By agreement between the Parties, it was decided that the case would proceed with successive written arguments, for a period of thirty days, starting with the Claimant, which led to the extension of the deadline referred to in section 1 of article 21 of the RJAT, pursuant to section 2 of the same article, fixing 2/03/2018 for the delivery of the arbitral decision and warning the Claimant that, until that date, she should proceed to pay the remaining arbitration fee.
The Claimant presented her Written Arguments on 5/01/2018, in which she reiterated the arguments put forward in the request for arbitral decision, without producing the additional documentary evidence requested by the Respondent.
The AT did not present counter-arguments.
II. PROCEEDINGS MANAGEMENT
The sole arbitrator is competent and was regularly constituted on 4/07/2017, in accordance with articles 2, section 1, paragraph a), 5 and 6, all of the RJAT.
The parties have legal personality and capacity, are legitimate and are legally represented, in accordance with articles 4 and 10 of the RJAT and article 1 of Ordinance no. 112-A/2011, of 22 March.
The case is not afflicted with defects that would invalidate it.

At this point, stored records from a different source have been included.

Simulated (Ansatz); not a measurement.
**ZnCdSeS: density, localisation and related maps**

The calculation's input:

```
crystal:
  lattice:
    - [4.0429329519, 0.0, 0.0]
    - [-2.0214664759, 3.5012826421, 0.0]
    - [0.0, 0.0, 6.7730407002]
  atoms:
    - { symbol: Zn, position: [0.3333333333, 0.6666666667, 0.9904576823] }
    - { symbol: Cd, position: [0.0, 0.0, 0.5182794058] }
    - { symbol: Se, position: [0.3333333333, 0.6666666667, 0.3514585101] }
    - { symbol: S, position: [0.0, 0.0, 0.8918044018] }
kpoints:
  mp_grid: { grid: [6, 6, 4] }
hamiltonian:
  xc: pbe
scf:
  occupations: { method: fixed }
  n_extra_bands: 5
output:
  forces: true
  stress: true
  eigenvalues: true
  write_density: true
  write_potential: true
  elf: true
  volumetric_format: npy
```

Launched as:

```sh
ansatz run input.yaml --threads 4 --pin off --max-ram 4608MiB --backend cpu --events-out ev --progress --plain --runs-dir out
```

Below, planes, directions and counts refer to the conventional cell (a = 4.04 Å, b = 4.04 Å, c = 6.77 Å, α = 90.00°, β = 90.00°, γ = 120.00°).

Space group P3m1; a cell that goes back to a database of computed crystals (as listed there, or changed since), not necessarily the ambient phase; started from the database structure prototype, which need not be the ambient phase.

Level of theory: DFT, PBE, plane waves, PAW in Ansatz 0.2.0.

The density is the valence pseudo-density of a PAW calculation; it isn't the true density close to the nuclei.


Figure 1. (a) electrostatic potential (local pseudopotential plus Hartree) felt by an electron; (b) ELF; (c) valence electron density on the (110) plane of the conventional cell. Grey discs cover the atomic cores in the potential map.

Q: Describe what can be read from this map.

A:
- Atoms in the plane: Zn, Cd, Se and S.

No exceptions were raised that the tribunal should examine and decide.
III. GROUNDS
III.1 MATTER OF FACT
With regard to the matter of fact, the Tribunal does not have to pronounce on everything that was alleged by the parties, but rather it is its duty to select the facts that matter for the decision and discriminate between the proven and unproven facts (see article 123, section 2 of the Code of Tax Procedure and Process and article 607, section 3 of the Civil Procedure Code, applicable by virtue of article 29, section 1, paragraphs a) and e) of the RJAT).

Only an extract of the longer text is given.